Saturday, September 25, 2010

Arnold Schwarzenegger: A Different Approach to Nietzsche?

It would appear that California Governor Arnold Schwarzenegger shares at least some of my interested in reading Friedrich Nietzsche, although there seems to be a clear disagreement over both choice of sources and how they are read.  Consider this report by Marisa Lagos from the Sacramento Bureau of the San Francisco Chronicle:
Children will not have to wear helmets when they hit the ski slopes in California after Gov. Arnold Schwarzenegger vetoed a piece of legislation Friday.

The measure by state Sen. Leland Yee, D-San Francisco, would have imposed a $25 fine on parents of minors caught skiing or snowboarding without a helmet, though supporters acknowledged the rule would be unlikely to be enforced. The language of the measure mirrors bicycle helmet laws already in place.

Schwarzenegger actually signed that bill, but vetoed a companion bill that would have required ski resorts to develop and publish safety plans and submit reports to state safety officials. The veto of that measure, AB1652 by Assemblyman Dave Jones, D-Sacramento, means that Yee's bill will not go into effect.

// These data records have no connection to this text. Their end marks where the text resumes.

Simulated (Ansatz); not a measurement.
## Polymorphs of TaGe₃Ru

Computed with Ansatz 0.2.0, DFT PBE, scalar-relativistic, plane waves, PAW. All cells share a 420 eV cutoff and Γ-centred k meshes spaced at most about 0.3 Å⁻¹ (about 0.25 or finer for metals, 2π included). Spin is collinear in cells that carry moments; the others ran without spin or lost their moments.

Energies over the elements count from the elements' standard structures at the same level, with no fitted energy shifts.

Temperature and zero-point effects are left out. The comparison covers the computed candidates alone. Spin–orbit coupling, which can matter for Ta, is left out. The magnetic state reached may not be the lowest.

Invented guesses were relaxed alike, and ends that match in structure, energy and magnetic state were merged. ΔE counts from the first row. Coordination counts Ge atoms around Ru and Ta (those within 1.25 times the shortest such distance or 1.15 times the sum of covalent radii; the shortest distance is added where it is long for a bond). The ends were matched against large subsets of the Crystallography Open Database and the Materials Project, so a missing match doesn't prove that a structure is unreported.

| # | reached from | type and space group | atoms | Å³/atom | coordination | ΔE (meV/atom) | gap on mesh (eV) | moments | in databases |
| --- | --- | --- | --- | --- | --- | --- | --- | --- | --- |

"Many California ski resorts are located on U.S. Forest Service land, and are already required to compile and file safety and accident reports with USFS as well as maintain some of this information in the resort management office," Schwarzenegger wrote in his veto message. "Ski resorts in California also already mark their ski area boundaries and trails with appropriate information. This bill may place an unnecessary burden on resorts, without assurance of a significant reduction in ski and snowboard-related injuries and fatalities."

Yee's bill, SB880, was opposed by some Republicans who said it amounts to "nanny government" and infringes on parents' rights.

But Yee - a child psychologist - argued that ski resorts are one of the only places of recreation where safety standards are absent, and said that the measure would significantly reduce traumatic brain injuries and deaths.
On the surface it would appear that our Governor cannot tell the difference between compiling and filing safety and accident reports and taking active measures to enforce safety regulations.  However, if he is capitulating to Republican aversion to "nanny government," then, in this case at least, it may reflect a deeper philosophical position, which is where Nietzsche enters the picture.

Where I have been more interested in the implications of Thus Spoke Zarathustra on such matters as political behavior and economic assistance, Schwarzenegger seems more interested in the wisdom of Twilight of the Idols, specifically as it is expressed in Section 8 of the "Maxims and Arrows" section:
Out of life’s school of war: What does not destroy me, makes me stronger.
In other words the ski slopes are just one of the classrooms of "life's school of war;"  and, having all but decimated the institutionalized classrooms in California's education system, our Governor would have kids seek classrooms in other venues.  Unfortunately, Schwarzenegger seems to have leapt over Nietzsche's preface on the way to this proposition, specifically the sentence:
Nothing succeeds if prankishness [Übermut] has no part in it.
One cannot read anything that follows the preface without accepting this premise (which may be one reason that Dennis Miller liked to draw upon that "school of war" for his monologues);  but, if in this particularly legislative decision the Governor has decided to assume his "Terminator persona," then there is clearly no room for Übermut in his reasoning.  The result is that "life's school of war" may assume a more serious role in State educational policy than either the goals or the needs of our public education system.  As Kurt Vonnegut would have said, "So it goes."